The usage of some 120 million tons of chemical fertilizer annually, however, has severely unbalanced this natural "nitrogen cycle" the report claims.

Less than half of that input is actually absorbed by plants; the remainder seeps into the environment and leads to a number of issues.

Gu and his colleagues examined over 1,500 field observations from croplands around the world and identified 11 critical techniques to reduce nitrogen losses while increasing crop yields.

Crop rotation is one such strategy, in which a variety of crops are grown on the same piece of land to optimize the movement of nutrients in the soil.

They discovered that the advantages of reducing agricultural nitrogen pollution outweigh the implementation costs of around $34 billion.

However, the suggested action could harm the fight against climate change.

"Basically, the impact of nitrogen management on climate change is neutral, or slightly damages the climate due to the reduction of carbon sequestration in ecosystems," Gu told AFP.
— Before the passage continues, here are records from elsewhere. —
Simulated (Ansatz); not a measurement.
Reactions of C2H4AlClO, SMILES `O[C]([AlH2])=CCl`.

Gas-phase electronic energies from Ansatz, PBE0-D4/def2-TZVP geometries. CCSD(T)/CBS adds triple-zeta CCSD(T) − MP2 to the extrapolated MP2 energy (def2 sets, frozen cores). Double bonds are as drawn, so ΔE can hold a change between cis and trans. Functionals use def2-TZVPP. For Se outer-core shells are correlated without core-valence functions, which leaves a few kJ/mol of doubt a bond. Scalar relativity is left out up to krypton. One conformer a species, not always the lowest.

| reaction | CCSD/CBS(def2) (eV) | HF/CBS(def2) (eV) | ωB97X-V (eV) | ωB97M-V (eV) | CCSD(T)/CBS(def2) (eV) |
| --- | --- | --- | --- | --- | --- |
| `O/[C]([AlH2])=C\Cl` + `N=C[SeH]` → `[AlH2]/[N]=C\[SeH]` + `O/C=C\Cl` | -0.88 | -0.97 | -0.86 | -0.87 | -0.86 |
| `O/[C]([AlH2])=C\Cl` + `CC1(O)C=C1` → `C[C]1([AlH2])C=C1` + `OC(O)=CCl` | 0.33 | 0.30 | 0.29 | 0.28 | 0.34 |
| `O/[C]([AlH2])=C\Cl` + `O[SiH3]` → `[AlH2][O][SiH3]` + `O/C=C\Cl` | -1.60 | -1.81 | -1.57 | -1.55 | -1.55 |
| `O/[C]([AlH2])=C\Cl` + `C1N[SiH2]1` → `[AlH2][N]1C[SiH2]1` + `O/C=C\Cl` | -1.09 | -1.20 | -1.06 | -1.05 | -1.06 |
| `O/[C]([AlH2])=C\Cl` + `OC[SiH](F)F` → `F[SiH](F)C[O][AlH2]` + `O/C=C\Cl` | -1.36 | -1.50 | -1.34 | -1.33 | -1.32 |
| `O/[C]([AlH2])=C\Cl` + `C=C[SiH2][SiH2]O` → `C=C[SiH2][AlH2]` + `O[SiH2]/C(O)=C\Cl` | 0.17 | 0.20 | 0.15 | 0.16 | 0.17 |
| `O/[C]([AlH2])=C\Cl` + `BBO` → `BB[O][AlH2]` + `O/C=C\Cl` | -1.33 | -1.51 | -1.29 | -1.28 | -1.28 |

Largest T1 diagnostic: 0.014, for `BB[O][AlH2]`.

Without the support of robust government policies, many smallholder farmers would not be able to afford the upfront costs associated with modern nitrogen management, despite their enormous benefits.

An advanced nitrogen management strategy might be subsidized by a nitrogen credit system, which would also profit from the increased food supply and less nitrogen pollution.

A financial budget might be established to start this beneficial cycle by charging polluting items and activities, food consumers, businesses that use agriculture for commercial food production, or businesses that employ farming to produce food.